I’m struggling teaching probability in AP Statistics for a lot of reasons, that I may enumerate and reflect on in a later post, but for now, here’s a problem from my text’s tests (numbers and exact context changed) that I found particularly troublesome for students.

“A grocery store examines its shoppers product selection and calculates the following: The probability that a randomly-chosen shopper buys milk is 0.34. The probability that the randomly chosen shopper buys bananas is 0.18. The probability that the shopper buys both is 0.11. Make a Venn Diagram and Two-Way table to represent these probabilities.”
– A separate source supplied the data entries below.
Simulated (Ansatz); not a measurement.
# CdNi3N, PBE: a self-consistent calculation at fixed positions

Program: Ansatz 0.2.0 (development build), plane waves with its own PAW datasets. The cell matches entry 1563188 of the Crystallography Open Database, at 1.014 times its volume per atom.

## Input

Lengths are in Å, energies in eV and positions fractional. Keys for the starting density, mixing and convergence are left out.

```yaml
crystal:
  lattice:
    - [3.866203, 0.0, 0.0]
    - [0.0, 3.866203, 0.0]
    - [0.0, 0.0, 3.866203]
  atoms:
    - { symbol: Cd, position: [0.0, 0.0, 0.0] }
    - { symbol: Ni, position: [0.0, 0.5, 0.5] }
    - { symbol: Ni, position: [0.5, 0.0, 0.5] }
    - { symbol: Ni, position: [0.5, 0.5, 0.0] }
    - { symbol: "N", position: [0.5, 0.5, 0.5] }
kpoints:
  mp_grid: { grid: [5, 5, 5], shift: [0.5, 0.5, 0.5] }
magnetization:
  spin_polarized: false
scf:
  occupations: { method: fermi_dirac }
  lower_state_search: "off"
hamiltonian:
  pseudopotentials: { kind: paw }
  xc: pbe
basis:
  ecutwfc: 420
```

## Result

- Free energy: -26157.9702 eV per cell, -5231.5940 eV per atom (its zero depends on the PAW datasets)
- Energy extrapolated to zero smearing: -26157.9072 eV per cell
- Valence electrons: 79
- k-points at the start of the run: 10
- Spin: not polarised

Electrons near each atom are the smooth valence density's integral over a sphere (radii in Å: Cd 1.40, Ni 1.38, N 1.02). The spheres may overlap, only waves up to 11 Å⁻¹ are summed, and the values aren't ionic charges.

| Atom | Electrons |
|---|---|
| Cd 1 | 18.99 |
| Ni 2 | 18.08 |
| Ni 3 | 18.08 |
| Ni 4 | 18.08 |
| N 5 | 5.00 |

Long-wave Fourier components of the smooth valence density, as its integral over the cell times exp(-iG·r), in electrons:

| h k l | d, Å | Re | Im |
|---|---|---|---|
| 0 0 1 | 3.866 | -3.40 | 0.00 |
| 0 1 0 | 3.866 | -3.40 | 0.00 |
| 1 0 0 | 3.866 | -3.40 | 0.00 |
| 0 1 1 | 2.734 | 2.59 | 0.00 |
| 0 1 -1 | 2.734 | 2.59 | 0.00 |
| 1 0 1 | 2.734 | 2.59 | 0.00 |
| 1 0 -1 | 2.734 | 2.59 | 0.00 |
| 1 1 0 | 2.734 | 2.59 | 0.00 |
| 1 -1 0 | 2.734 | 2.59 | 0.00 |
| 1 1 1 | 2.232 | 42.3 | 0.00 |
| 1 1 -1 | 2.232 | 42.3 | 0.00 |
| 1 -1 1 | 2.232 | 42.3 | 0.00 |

We did several problems like this in class (though not enough, and not explicitly enough) and they mostly did pretty good. This particular problem, which I gave them on a quiz, caused a nearly full-class freak out. I got a lot of 2-way tables that looked like this:

Milk | Bananas | ||

Buy | .34 | .18 | .53 |

Don’t Buy | .66 | .82 | 1.26 |

1 | 1 |

instead of this:

Buys Milk | Does not buy milk | ||

Buys Bananas | 0.06 | .12 | .18 |

Does not buy Bananas | .28 | .44 | .82 |

.34 | .66 | 1 |

Some students started making the first table, realized it didn’t follow the normal properties of a 2-way probability table, and freaked out, but without hints and prodding from me they had a VERY hard time figuring out the correct things to go in the headers.

I had never seen this before.

I think the problem comes in the analysis of the question to figure out what the *variables* of this scenario are (there should always be two for a two way table) and what the *outcomes* are. We have talked in class about thinking of a variable as being like the question we ask, and the outcomes are the possible answers. So in this case the correct interpretation is two different questions: “Did you buy milk?” and “Did you buy bananas?”, each with two different possible outcomes.

They instead imagined the question “What did you buy?” with a more open-ended set of possible answers. So they thought milk and bananas belonged on the same row/column. Some realized this caused issues with mutual exclusivity (though not as many as I’d hope) and ended up making a **one-way table** with the variable “bought” and the answers “milk” “bananas” “both” “neither”. Which , if you mean “milk and not bananas” when you say “milk” at least allows for mutual exclusivity and a sum of 1, but it does lose out on most of the advantages of a 2-way table.

I will test today by asking the same questoin with a different scnenario as a warmup, replacing “bought bananas” with “were men”. I think this will help them realize that there are actually two DIFFERENT QUESTIONS rather than two different answers to the same question, and it may help them clarify their thinking.